60m/5MHz conditions

I know many people have horribly noisy RF environments thanks to all the naff consumer electronics we stuff our houses with nowadays. Some people have to suffer semi-permanent S9 noise levels. Out on the hills, the difference is quite stunning. Yesterday on Uamh Bheag (pronounce sort of like “hoover beg”) local propagation on 60m was very, very strong and the summit is nice and remote which means the noise level was very, very low.

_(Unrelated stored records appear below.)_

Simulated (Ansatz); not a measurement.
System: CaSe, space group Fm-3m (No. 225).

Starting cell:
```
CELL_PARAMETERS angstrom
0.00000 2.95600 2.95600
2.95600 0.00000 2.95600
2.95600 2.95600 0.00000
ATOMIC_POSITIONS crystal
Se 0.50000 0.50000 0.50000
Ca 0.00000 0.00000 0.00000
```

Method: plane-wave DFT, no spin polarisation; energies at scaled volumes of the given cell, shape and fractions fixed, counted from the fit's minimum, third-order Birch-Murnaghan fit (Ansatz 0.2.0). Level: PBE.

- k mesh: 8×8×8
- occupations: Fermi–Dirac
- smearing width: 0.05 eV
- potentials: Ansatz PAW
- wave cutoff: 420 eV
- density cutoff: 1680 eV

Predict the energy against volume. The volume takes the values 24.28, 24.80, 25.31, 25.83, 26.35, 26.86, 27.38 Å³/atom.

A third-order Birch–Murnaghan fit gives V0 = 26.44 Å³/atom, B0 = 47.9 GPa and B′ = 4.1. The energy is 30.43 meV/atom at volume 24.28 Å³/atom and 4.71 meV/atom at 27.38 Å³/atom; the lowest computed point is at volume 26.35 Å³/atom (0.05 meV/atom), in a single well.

GB3WES was the strongest I’ve ever heard it, almost painfully loud. Louder than GB3ORK by a big margin. What amazed me was this was the first time I ever heard all the power level steps on the beacon transmission. 10W to (by my reckoning) 158uW in 9 steps and every single one was distinct in the FT-817’s standard SSB B/W. Even at that tiny output level, the signal was quite easy to copy above the wind noise etc. on the summit. At home I often hear GB3ORK or GB3RAL nearly as strong, GB3WES being the nearest is noticably weaker. The best I’ve heard at home is 5 steps and that’s when the S6 noise monster has gone away.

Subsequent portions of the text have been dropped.